Appropriate data handling is guaranteed by companies that have earned security standard certification, with ISO-27001 being the best known.
We’re proud to say that Windmill Digital is ISO-27001 certified.
Encryption includes mathematical algorithms that convert information into specific codes that are only recognized by the receiver. Data encryption is an effective way of securing user information. Advanced Encryption Standard (AES) is the most popular data encryption algorithm for storage encryption. Others include RSA, which consists of a private and public encryption key; and Twofish is a freeware algorithm that allows data to be encrypted seamlessly into 128-bit blocks. Another alternative algorithm is 3DES, which is popular in safeguarding credit card PINs. To avoid hackers from misusing information, Pretty Good Encryption (PGE) can be used.
To maintain the security standard of your fintech app, encrypt information such as users’ names, addresses, social security numbers, payment histories, account numbers, etc.
Think about coding standards
Your fintech app should be effortlessly transferrable between different devices. There’s no point in having a secure app logic or infrastructure if the coding is inadequate. Securing your fintech app means securing its design, code optimization, and infrastructure. Consider everything from input validation to password management. Input validation, for instance, will restrict hackers from transferring malicious codes into your app.
You might want to avoid using SQL Injections, as hackers can send unverified SQL-related questions to your database. This can give them access to confidential information. To avoid hacking via SQL injections, consider simulating attacks on your app to see if they worked.
If you’re using third-party tools or libraries ensure they are from trusted sources only. Choose ones that update their software to meet the necessary security compliances.
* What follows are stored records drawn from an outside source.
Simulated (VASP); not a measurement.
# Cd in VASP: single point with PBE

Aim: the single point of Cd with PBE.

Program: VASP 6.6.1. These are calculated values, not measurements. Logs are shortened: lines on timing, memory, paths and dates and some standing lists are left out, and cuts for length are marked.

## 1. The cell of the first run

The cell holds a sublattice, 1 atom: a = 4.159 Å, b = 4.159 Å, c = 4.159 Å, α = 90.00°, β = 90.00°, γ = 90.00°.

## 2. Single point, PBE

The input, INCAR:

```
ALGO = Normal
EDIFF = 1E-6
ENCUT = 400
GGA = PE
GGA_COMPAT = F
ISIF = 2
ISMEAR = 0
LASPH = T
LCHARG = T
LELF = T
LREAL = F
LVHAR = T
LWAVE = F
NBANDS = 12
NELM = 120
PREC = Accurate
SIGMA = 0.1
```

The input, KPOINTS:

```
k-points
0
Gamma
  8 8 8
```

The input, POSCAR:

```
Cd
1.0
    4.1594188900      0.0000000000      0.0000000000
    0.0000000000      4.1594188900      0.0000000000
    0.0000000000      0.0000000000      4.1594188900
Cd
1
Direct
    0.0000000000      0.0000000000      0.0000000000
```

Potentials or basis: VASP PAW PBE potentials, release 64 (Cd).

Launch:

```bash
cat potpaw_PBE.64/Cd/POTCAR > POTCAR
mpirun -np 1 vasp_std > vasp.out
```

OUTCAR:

Whether it’s getting the app logic right or having optimal infrastructure security and coding standards, you must tick all the security boxes. Research has found that cybercrime increases by 15 percent every year, making it important to secure your fintech app now more than ever. It’s vital to have an efficient team as well who are well trained. Updating and educating fellow team members regularly regarding any updates in your security standards can be beneficial.